Maximum size for a SQL Server Query? IN clause? Is there a Better Approach [duplicate]
Possible Duplicate:
T-SQL WHERE col IN (…)
What is the maximum size for a SQL Server query? (# of characters)
Max size for an IN clause? I think I saw something about Oracle having a 1000 item limit but you could get around this with ANDing 2 INs together. Similar issue in SQL Server?
UPDATE So what would be the best approach if I need to take say 1000 GUIDs from another system (Non Relational Database) and do a "JOIN in code' against the SQL Server? Is it to submit the list of 1000 GUIDs to an IN clause? Or is there another technique that works more efficiently?
I haven't tested this but I wonder if I could submit the GUIDs as an XML doc. For example
<guids>
<guid>809674df-1c22-46eb-bf9a-33dc78beb44a</guid>
<guid>257f537f-9c6b-4f14-a90c-ee613b4287f3</guid>
</guids>
and then do some kind of XQuery JOIN against the Doc and the Table. Less efficient than 1000 item IN clause?
Every SQL batch has to fit in the Batch Size Limit: 65,536 * Network Packet Size.
Other than that, your query is limited by runtime conditions. It will usually run out of stack size because x IN (a,b,c) is nothing but x=a OR x=b OR x=c which creates an expression tree similar to x=a OR (x=b OR (x=c)), so it gets very deep with a large number of OR. SQL 7 would hit a SO at about 10k values in the IN, but nowdays stacks are much deeper (because of x64), so it can go pretty deep.
Update
You already found Erland's article on the topic of passing lists/arrays to SQL Server. With SQL 2008 you also have Table Valued Parameters which allow you to pass an entire DataTable as a single table type parameter and join on it.

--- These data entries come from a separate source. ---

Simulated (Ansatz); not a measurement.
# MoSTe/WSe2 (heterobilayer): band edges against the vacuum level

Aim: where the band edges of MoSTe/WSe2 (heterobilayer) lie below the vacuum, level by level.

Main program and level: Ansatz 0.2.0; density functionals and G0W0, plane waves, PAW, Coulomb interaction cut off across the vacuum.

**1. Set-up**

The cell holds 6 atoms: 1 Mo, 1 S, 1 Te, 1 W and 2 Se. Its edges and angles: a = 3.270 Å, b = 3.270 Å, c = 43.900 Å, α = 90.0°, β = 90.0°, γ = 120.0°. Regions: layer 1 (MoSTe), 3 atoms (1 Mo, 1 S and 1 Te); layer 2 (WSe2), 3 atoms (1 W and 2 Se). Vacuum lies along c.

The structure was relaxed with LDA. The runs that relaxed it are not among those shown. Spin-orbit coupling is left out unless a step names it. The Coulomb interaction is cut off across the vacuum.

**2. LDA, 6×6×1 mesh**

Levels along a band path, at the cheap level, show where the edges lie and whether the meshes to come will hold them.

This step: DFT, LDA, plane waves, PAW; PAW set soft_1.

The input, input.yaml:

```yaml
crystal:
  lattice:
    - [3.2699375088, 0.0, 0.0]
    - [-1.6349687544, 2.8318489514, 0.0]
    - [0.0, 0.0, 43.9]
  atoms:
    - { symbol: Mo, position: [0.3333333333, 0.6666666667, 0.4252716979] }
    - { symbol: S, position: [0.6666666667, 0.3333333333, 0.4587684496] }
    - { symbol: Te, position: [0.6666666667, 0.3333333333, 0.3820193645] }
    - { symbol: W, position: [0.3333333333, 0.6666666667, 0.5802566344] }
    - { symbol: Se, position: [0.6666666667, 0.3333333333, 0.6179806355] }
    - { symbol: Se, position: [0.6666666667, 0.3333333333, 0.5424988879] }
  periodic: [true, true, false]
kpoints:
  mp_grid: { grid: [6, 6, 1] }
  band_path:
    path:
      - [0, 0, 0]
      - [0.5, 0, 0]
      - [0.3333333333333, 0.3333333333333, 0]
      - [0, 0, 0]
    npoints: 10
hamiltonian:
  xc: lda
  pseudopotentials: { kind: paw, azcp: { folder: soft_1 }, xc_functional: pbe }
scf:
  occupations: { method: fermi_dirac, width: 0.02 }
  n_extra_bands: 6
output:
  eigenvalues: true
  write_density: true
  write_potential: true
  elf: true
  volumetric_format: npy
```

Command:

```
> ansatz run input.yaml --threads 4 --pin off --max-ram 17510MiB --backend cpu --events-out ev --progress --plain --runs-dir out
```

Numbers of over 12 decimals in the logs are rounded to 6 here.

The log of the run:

XML and XPath is another viable solution:
SELECT ...
FROM Table
JOIN (
SELECT x.value(N'.',N'uniqueidentifier') as guid
FROM @values.nodes(N'/guids/guid') t(x)) as guids
ON Table.guid = guids.guid;
The SQL Server Maximums are disclosed http://msdn.microsoft.com/en-us/library/ms143432.aspx (this is the 2008 version)
A SQL Query can be a varchar(max) but is shown as limited to 65,536 * Network Packet size, but even then what is most likely to trip you up is the 2100 parameters per query. If SQL chooses to parameterize the literal values in the in clause, I would think you would hit that limit first, but I havn't tested it.
Edit : Test it, even under forced parameteriztion it survived - I knocked up a quick test and had it executing with 30k items within the In clause. (SQL Server 2005)
At 100k items, it took some time then dropped with:
Msg 8623, Level 16, State 1, Line 1 The query processor ran out of internal resources and could not produce a query plan. This is a rare event and only expected for extremely complex queries or queries that reference a very large number of tables or partitions. Please simplify the query. If you believe you have received this message in error, contact Customer Support Services for more information.
So 30k is possible, but just because you can do it - does not mean you should :)
Edit : Continued due to additional question.
50k worked, but 60k dropped out, so somewhere in there on my test rig btw.
In terms of how to do that join of the values without using a large in clause, personally I would create a temp table, insert the values into that temp table, index it and then use it in a join, giving it the best opportunities to optimse the joins. (Generating the index on the temp table will create stats for it, which will help the optimiser as a general rule, although 1000 GUIDs will not exactly find stats too useful.)